Are you brave enough to do the wrong thing?

Theodore Roosevelt, the 26th President of the United States, is consistently ranked as one of the greatest U.S. Presidents.  In fact, he’s held in such high regard that his face is carved into Mount Rushmore in South Dakota alongside three other great presidents.

However, did you know that he had a pretty incredible number of setbacks?

  • He suffered from asthma as a child
  • Roosevelt’s first wife died two days after giving birth…and his mother died the same day in the same house
  • After those dual tragedies, he became a cattle rancher in the Dakotas…and blizzards destroyed his herd
  • He won his first election (New York State Assembly) and lost his second (New York City Mayor)

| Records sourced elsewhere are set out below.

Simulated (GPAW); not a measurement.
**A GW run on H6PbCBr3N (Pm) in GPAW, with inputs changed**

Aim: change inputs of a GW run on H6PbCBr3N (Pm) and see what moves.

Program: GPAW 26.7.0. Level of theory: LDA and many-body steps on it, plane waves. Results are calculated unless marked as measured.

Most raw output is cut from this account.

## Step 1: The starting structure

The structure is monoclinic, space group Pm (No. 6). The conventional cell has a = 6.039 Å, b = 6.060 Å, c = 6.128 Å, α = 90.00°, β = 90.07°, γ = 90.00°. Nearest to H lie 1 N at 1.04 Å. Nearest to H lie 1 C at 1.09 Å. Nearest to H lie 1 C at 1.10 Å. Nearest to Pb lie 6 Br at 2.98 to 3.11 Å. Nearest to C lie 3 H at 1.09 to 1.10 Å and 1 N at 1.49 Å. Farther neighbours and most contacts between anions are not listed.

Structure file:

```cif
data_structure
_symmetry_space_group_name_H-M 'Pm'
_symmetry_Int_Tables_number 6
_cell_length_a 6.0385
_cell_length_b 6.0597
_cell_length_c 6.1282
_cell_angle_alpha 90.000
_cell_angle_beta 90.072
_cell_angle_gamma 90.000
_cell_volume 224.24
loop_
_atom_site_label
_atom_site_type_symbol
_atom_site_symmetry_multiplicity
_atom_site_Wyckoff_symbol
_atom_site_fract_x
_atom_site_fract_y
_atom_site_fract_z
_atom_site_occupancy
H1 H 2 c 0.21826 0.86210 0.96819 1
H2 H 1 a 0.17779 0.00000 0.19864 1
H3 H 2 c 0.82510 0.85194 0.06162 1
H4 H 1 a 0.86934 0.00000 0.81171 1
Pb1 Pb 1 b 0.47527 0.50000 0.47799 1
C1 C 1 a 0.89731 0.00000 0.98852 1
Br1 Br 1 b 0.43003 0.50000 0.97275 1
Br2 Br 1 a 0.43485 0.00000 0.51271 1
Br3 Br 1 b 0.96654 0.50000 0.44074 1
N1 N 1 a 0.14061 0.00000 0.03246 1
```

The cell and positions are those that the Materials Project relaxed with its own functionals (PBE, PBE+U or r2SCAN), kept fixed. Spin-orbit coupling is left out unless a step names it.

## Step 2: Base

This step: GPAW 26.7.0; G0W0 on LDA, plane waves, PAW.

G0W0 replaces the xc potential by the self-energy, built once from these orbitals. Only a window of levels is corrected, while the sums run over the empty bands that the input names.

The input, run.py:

His exploits became legendary after these potentially devastating losses.  He became the equivalent of Secretary of the Navy, formed the famous Rough Riders, served as Governor of New York, U.S. Vice President, and U.S. President.  While President, he ordered construction of the Panama Canal AND won the Nobel Peace Prize.

Theodore Roosevelt

Roosevelt was able to have a good laugh, even after some significant setbacks

How did Roosevelt progress from the early setbacks in his life?  I found this quote that really challenges me:

In any moment of decision, the best thing you can do is the right thing, the next best thing is the wrong thing, and the worst thing you can do is nothing. – Theodore Roosevelt

Today, I’m striving to do SOMETHING…and I hope you will too!